China's first woman astronaut successfully soars into space
China today fired its longest and heaviest rocket, successfully sending its first woman astronaut along with two male colleagues into space to conduct the maiden manned docking of its space lab being built to rival Russia's Mir International Space Station.
In a text-book launch, Shenzhou-9 (Divine Craft) space ship carrying the three astronauts blasted off from the Jiuquan Satellite Launch Center in Gansu province. About ten minutes later it reached its intended orbit bringing cheers all around.
This is the longest and heaviest rocket China used so far, state television which telecast the event live said. The launch also highlights China's long range missile capability.
Liu Yang, who as an airforce pilot handled many emergencies with calm and composure got the honour to become China's first woman astronaut and world's 57th space woman.
Hailing from Linzhou in Central China's Henan Province, Liu became an astronaut in 2010.
Before the blast off the astronauts were given a reception by Wu Bunggo, Chairman of China's state legislature, the People’s Congress.
China conducted first manned mission in 2003 followed it up in 2005 and 2008. Experts say the design of Shenzhou rockets resembles the Russian Soyuz spacecraft.
Jing Haipeng, 46, will be the commander of the flight and Liu will be the manual docking operator of it.
The three-member crew will carry out China's first manned space docking mission, an important step toward building a space station by 2020.
Wu Ping, spokesperson for the manned space programme, said the mission includes both a robotic docking and a manual docking between the spacecraft and the orbiting Tiangong-1.
Astronauts will get out of the spacecraft and enter the Tiangong-1 space lab module for the first time.
They will stay in Tiangong-1 for about 10 days before returning to earth, she said.
"With this mission, China is expected to fully test its space rendezvous and docking technologies - "the precondition for building a space station" -and check the space lab module's ability to accommodate astronauts," she said.
The space station being built to rival Mir was expected to be ready by 2020.

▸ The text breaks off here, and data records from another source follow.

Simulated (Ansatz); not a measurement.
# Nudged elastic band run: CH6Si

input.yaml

Participation of the first woman astronaut will help test the products and equipment that China develops for women in space, and evaluate its selection standards and training tactics for women astronauts, she said.
A woman astronaut was chosen as ladies have advantages of being thoughtful, meticulous and tolerant, which will help improve the crew's working efficiency.
"Also, it is the indispensable trend and the anticipation of the people," she said.
The first woman in space was former Soviet Union cosmonaut Valentina Tereshkova, who entered space and history in June 1963 after that Women from US, UK, France, Canada, Japan and South Korea have also been to space.
"Even though Tiangong-1 is very modest compared to the International Space Station (ISS), and even to the first Russian and US space stations, it is nonetheless a starting point for long-term Chinese expeditions in Earth orbit," space policy analyst Marcia Smith, founder and editor of spacepolicyonline.com, told news portal space.com.
This is an attempt by China to build its permanent space station besides its efforts to build its Global Positioning System (GPS).
Pang Zhihao, managing editor of Space International magazine published by the China Academy of Space Technology said that many breakthroughs are set to be made in Chinese space technology during the Shenzhou-9 mission.
"The mission will test the manual docking, of which the success ratio is very high because astronauts on board can make adjustments to ensure the docking is accurate and safe.
Furthermore, the 13-day mission in space will fully test the functions of Tiangong-1," Pang said.